Oct 6, 2020

Saturday Night Fever

Saw Saturday Night Fever, expecting a Grease-like romp but actually getting a The Outsiders-style harsh look at the desperate lives of kids who hang out in dance halls, their bodies aging and their dreams drying up.  It was a bit of a surprise.

The film follows Travolta, the Dancehall King, who works at a paint shop and dances every Saturday.  He falls in love with a fancy dancy lady who disdains him and his life.  "You're a cliché!  You're nowhere on your way to no place."  She's getting out of there and improving her life, but even she only works in a talent agency and brags constantly about getting movie stars coffee.  Yeah, she's trying to get out of the slums, but she dances the nights away on the weekends too.
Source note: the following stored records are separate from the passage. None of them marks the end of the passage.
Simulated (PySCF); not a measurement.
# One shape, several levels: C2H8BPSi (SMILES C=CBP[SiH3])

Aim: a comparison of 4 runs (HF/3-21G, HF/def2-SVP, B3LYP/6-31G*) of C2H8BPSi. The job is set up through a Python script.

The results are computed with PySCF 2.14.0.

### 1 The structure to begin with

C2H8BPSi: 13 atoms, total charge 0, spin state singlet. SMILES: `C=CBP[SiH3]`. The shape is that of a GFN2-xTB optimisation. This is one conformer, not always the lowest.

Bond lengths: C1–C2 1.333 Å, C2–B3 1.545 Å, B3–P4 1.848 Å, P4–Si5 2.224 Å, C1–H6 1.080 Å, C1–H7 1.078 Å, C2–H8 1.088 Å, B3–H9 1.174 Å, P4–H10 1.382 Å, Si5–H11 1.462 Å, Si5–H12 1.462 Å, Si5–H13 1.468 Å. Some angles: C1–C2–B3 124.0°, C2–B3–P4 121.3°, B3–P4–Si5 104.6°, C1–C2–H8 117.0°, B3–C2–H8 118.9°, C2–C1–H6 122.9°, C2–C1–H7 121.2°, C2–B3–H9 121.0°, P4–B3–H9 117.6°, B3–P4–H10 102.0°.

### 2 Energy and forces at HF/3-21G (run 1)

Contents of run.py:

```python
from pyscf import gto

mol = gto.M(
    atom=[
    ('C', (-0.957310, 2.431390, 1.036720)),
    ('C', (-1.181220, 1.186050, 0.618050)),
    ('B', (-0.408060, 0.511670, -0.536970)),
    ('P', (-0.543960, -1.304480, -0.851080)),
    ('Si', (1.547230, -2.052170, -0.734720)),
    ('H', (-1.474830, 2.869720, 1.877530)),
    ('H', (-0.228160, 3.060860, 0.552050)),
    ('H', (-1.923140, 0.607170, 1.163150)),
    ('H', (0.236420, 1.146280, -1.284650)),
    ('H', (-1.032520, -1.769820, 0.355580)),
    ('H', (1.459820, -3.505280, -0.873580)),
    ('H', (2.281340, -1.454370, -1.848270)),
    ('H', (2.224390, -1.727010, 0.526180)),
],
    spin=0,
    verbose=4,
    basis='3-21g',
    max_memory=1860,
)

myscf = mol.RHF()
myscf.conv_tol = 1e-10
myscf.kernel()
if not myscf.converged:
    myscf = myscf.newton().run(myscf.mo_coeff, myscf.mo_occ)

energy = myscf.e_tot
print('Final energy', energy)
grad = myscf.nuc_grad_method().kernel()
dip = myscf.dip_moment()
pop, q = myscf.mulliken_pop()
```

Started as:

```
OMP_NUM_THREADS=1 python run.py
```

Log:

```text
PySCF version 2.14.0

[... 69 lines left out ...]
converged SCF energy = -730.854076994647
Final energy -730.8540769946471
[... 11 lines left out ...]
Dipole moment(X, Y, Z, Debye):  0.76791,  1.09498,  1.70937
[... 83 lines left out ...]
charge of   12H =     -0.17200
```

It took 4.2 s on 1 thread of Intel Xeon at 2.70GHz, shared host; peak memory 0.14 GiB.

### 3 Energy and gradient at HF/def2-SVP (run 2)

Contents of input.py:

Outside of dancing, Travolta hangs out with a gang of tough kids who get into turf wars and get girls pregnant.  There's a theme of people not really having direction - bumbling into marriages or jobs, as though that will bring their lives meaning or give them direction.  It's ultimately pretty sad.

The film is teenage-focused.  It's tough to remember sometimes because Travolta's character claims to be 19, despite Travolta being 23 (and likely only in movie-years) but these are kids, preoccupied by feeling good and looking good.  They're having fun but they're seeing the unfairness of life and slowly recognizing that their dreams are hollow.  But maybe the doomed pursuit of a dream is enough.  They're not going to get fulfilling jobs and they're likely going to get trapped into marriages if they don't die in shootouts first.  So why not just dance?

The film is surprisingly melancholy.  It's not a total bummer.  It dwells in desperation, but there's joy there too.  The film is subtly about a search for meaning in life, and thus is a very adolescent kind of film.  I wish they'd gotten actual teenagers to play these parts, but this is alright too.  You do have tolerate a lot of disco however.  This film loves its dance and musical interludes.